Learning to Match Using Local and Distributed Representations of Text for Web Search (WWW’17)

The idea of this paper is to combine a local matching with distributed learning. In a local matching, a relevance is determined by the exact match between a query and a candidate document. This approach is commonly used in a traditional IR and it has a key advantage such as it is required no training information, scalable, and it is not domain specific. Moreover, the matching model is important to find a new document. If the match term is unique, then we should be able to locate the new document right away.

The distributed learning approach embeds both query and document to a semantic space and computes similarity in that space. The traditional approach such as LSI, PLSA and LDA learn document topic distribution as a continuous vector and the most relevant document is the one that is closest to the embedded query. The distributed representation is important because it can capture semantical similarity where the exact match is unable to do so.

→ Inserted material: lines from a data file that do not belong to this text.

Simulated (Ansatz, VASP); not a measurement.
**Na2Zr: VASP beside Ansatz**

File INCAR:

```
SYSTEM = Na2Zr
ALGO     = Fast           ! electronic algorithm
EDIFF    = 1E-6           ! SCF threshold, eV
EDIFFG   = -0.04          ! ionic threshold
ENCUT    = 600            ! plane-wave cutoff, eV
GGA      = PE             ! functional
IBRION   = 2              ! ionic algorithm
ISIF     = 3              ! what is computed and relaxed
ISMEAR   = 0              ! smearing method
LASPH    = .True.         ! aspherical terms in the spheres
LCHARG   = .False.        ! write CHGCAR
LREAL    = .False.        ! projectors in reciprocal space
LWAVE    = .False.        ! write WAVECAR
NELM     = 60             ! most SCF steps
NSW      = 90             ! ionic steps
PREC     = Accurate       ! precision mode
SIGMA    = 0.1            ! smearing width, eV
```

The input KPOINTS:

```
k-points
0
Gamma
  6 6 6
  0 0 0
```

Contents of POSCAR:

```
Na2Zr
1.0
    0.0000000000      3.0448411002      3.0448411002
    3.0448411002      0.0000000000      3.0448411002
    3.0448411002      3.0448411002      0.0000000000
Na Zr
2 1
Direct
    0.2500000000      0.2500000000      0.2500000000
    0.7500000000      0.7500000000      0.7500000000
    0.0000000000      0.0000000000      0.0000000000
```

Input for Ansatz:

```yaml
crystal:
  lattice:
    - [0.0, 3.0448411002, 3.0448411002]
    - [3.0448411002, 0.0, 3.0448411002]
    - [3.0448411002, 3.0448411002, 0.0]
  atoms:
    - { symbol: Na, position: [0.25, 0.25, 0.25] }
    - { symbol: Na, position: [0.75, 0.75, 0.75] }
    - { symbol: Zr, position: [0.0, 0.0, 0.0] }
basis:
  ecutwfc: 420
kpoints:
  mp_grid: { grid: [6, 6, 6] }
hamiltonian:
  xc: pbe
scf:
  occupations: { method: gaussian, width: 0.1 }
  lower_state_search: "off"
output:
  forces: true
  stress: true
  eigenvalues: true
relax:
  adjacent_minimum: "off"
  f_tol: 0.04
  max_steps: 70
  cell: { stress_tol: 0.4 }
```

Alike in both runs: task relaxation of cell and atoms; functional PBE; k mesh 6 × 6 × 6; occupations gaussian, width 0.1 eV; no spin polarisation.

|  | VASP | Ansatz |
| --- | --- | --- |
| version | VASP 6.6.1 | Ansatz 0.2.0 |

Combining these two models are not a new idea. Wei [2] uses LDA to augment a traditional retrieval model and demonstrates a performance gain. This paper combined two deep neural networks models: one for local matching, another for distributed learning by jointly learning both model parameters.

This paper explains the model architecture, which is heavily engineered, with convolutional and pooling layers, sophisticated input. The Hadamard product layer is used for computing exact match on embedded documents and query.

I feel this paper has a good motivation of why combing local matching with distributed representation might be a good idea. However, the motivation of choosing specific model architecture is not clear. This made me doubt if the performance does really come from combining two approaches or simply the choice of architecture. Furthermore, the local matching wants to capture the matching positions, but in order to do so, all documents must have the same length. Thus, the author picked the first 100 or 1000 words as the document representation. This means that we discard a lot of information.

I am not sure why the author chose to use character n-graph as an input feature. Why he did not use a simple term frequency or raw documents? The missing explanation has weakened this paper. However, the figure 6, the author embedded each retrieval performance vector onto 2D space is interesting. This simple visualization can be used to compare model similarity.


[1] Bhaskar Mitra, Fernando Diaz, and Nick Craswell. 2017. Learning to Match Using Local and Distributed Representations of Text for Web Search. In WWW’17. 1291-1299.

[2] X. Wei and W. B. Croft. Lda-based document models for ad-hoc retrieval. In SIGIR’06. 178-185.